Through toy drives and turkey giveaways, hip-hop’s megastars try to convince us that there’s not a concerted effort to commercialize concerts. At the Met Gala, Black artists raise their cloaks and lower their diamond masks hoping to hide how their corporate allowances allow Black communities to be decimated. Yet after all these years of watching rappers keep such close company with Fortune 500 companies, it grows harder and harder to pretend that emcees’ stage acts are acting on behalf of some greater good. No matter how many gang signs they flash, we can sense they aren’t showing their true colors. And no matter how much they boast of Glocks and choppers, we can still see they are not shooting straight.
In 2023, during hip-hop’s 50th anniversary, some music critics mustered only grumbling tributes and sighing salutes. There was a sense that the genre was drowning in too many profanity-laden verses swearing loyalty to Adidas and Audemars. Too many DJs putting a street spin on product placement. Too many sponsored content pop-ups and affiliate marketing gigs rendering the 808s humdrum and the poetry prosaic. As Jason England put it in the Defector, “Hip-hop has become ornamental. Biggie is on Old Navy and Gap t-shirts,” and the genre was now “fully married into global hyper-capitalism.”

Yet so many fans recall something different—recall a time when listeners could easily hear the republicanism of our enslaved ancestors in rap music. The republicanism that rejected wage labor and compelled Frederick Douglass to call for cooperative unions. Today however, the Republicanism in rap is more that of Donald Trump features on Kodak Black songs. It is the Republicanism that has drawn Benny the Butcher and Sexyy Red toward the MAGA coalition through the allure of tax cuts and “a businessman in the White House.”

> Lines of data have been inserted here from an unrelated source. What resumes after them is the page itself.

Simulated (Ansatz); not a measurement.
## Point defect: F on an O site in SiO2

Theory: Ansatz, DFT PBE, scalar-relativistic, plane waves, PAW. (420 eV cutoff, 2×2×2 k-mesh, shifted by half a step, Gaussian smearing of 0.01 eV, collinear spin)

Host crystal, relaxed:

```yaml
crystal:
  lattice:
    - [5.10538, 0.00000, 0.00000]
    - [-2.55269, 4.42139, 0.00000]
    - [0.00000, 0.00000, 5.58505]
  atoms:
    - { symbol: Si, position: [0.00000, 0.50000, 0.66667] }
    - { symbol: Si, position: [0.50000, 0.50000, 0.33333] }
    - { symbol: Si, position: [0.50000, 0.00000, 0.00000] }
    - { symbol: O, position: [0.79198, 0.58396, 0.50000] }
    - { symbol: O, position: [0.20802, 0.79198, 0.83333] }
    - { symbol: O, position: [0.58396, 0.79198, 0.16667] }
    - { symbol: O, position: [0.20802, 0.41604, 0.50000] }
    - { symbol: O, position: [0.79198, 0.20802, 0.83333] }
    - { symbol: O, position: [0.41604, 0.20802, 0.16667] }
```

Shredding and ripping, you can hear hip-hop fighting for its soul. One second, Cardi B is campaigning for Bernie Sanders and his platform of employee ownership; the next, she’s rapping, “I’m a boss, you a worker, bitch,” as she films McDonald’s ads and invests in landlording. On one song, an artist like Nas will spit, “Really what’s in my mind is organizing a billion Black motherfuckers/To take over JP Morgan and Goldman and Sachs/And teach the world facts and give Saudi they oil back”; on the next, he is droning on about how he’s grown wealthy “from money off tech” and lives life “one IPO to the next.”
Much like these divided artists, hip-hop is tugged between the people and the plutocracy. The plutocrats’ agenda is clear. They intend to keep turning acid raps into saccharine pitches for Kit Kats, to continue producing what Big KRIT lambasted as “commercialized sing-alongs,” which “celebrate the very shit that slows us down and probably kill [us].” Yet despite the countless billions spent on corralling artists into defending an economy they’ve long denounced, the war for Black music is not yet lost.
Even with all its foibles, hip hop still offers (from time to time) perhaps the most radical mass media labor critique—a structural critique not just asking for better jobs with fewer hours and more pay but questioning the construct of a job in the first place. It’s one of the few pop-culture mediums making the case that workers should be free of owners altogether, that laborers themselves should own the fruits of their labor and direct their actions and their economic lives.
In our post-Occupy, post-Bernie era, as leftists grasp and fail to find ways to connect with the Black masses, hip-hop still offers a means, language, and aesthetic to voice the populist fury of America’s long-languishing Black working class. Yet, if the genre is to achieve its potential, if it is to become the gadfly that it can be, we must call it what it is right now—corrupt. If we do not, if we continue to pretend that it is something else, we will be trapped in the bars that rappers spit at us, trapped by capitalist anthems that make us sway and twerk to the beat, as we dance on our own graves.




Love this! You write like an MC. I also wonder who is attracted to hip hop as an art form or career path and why? I feel like it's people swayed by capitalism or patriarchy more so than seeing the potential of the art form to say "fuck the police." Or of course, those are probably the only rappers getting signed and paid. I'm sure there are plenty of exceptions.
Aaron, no pressure, but when we getting the public reading?! Love the musicallity of the words on this joint. Solid work!